In terms of its geopolitical alignment, Ukraine shows little of the kind of ambivalence that characterized its official policies before the 2010s. No longer ready to pursue the ‘multi-vector’ policies
after the Russian 2014 annexation of Crimea, Ukraine has been leaning further in the direction of the West, with its two strategic goals of gaining membership of the European Union and NATO cemented in the country’s constitution since 2019.
The war appears to have affected the setting here, too. The prospect of Ukraine ever becoming an EU member has suddenly improved with the European Union’s late-June decision to grant Ukraine a candidate country status. While the EU membership goal enjoys unequivocal support within the domestic polity, Kyiv’s active insistence on the need to be
accepted into NATO appeared to be abandoned in the early days of the war, although some of the more recent indications suggest that this departure was just a temporary step back from the otherwise unchanged long-term aspiration. In any case, with the war still raging inside Ukraine, and much reform work to be done after the war is over, each goal is unlikely to be met soon.
In large part due to the war, domestic politics have undergone little change over the last few months. The current administration, of President Volodymyr Zelensky, remains firmly in control of the situation, with the
president himself perceived by many Ukrainians as a war hero, keeping all his potential political rivals far behind in popularity ratings. The liquidation of pro-Russian political parties that began in March is now complete, following a mid-September court ruling to reject an appeal by the main such party against its formal ban. At the other end of the political spectrum, the pro-European opposition can be seen generally sticking to the principle of maintaining internal unity on defence and foreign policy issues.
TREND ▲
The war has increased the risk of expropriation but mostly, if not exclusively, regarding assets owned by the Russian state and its citizens. A special law passed in March allows the government to nationalise such assets, without making any compensation or reimbursement, based on proposals to be submitted by the National Security and Defence Council. In addition, in May, legislators passed a law that opened the way for confiscation of assets belonging to Russian legal entities and physical persons through non-criminal proceedings in court. That law was to be applied based on a verdict of Ukraine’s High Anti-Corruption Court, following a respective suit filing by the Justice Ministry. However, at the time of writing, it has only been used once.
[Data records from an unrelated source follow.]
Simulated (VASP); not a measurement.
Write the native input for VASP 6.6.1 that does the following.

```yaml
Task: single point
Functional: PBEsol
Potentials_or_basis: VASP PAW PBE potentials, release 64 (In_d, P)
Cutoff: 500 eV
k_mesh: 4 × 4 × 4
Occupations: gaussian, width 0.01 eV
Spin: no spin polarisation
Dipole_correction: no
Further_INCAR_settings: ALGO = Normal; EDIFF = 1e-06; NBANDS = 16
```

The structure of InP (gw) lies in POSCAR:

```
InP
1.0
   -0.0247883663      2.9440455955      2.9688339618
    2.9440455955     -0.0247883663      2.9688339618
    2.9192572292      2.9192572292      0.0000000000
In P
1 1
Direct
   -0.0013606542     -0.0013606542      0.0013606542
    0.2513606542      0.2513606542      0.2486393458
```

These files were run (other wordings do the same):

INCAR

The war continues to preclude any political street activism across Ukraine. Mass gatherings and manifestations are forbidden under the martial law introduced inside the country immediately upon the Russian invasion, as of February 24, and has since been extended three times, most recently until November 21. Given past experience, however, post-war domestic politics can be expected to return to their normal functioning, which in Ukraine means whilst animated would not involve significant outbursts of political violence.
TREND ▼
This risk has traditionally been low. The country has only experienced terrorist attacks associated with the post-2014 situation in the east. Those attacks proved sufficiently random and occurred for the most part during the first year of the war in Donbas. A situation similar to what had occurred during the ‘hot’ phase of the Donbas war began to develop – and on a far more serious scale – in the first two months from February. At that point, there was a constant stream of reports about Ukrainian police and territorial defence units capturing various saboteurs and infiltrators in large cities and towns under government control. However, the subsequent period has seen less of such reports, apparently reflecting the changing war dynamic in the wake of the Russian army’s forced retreat from areas to the north of the capital Kyiv.
The local currency, the hryvnya, has been under renewed devaluation pressures since the beginning of the Russia/Ukraine crisis. To fend these pressures off, the central bank immediately, on the very first day of the Russian invasion, fixed the hryvnya against a de-facto peg, the U.S. dollar, in the official exchange rate. At the same time, commercial banks and non-bank exchange points could still buy and sell currency at their own rates, normally exceeding the official one by 10%-20%.
This situation of multiple exchange rates persists, with the only principal recent change coming from an effective one-off devaluation of the official hryvnya-dollar exchange rate in late July. As a result, the hryvnya was quick to devaluate in the other rates, too, albeit less sharply, where it remains prone to further weakening amid stubbornly strong demand for foreign currency.
In terms of trade sanctions, the respective risk concerns only Russia again and arose even before its late-February invasion. At the end of 2021, the government renewed its long-standing trade sanctions against Russia. This included another one-year extension of a 2016 resolution cancelling all trade preferences for Russian goods, introduced in response to Russia’s suspension of free trade with Ukraine. In December the government extended special duties on imports of such Russian energy carriers as diesel fuel, liquefied gas, and most types of coal, originally introduced in August 2019 and extended for a year.
For much of 2022, the sovereign default risk tended to increase before being reduced considerably by Ukraine’s debt restructuring measures undertaken over the last two months. In early August, the government announced a restructuring deal with holders of Eurobonds worth a total of USD22.6 billion. The deal covers government-issued Eurobonds presently in circulation and postpones their servicing for two years.
In mid-September, the government reported signing a memorandum on debt restructuring with a group of official creditors from the Paris Club. This document seals the creditors’ consent, initially announced in late July, to suspend until the end of 2023 remittance and servicing of loans provided to Ukraine for the sum of around USD3.1 billion, with a possibility of extending the suspension for another year.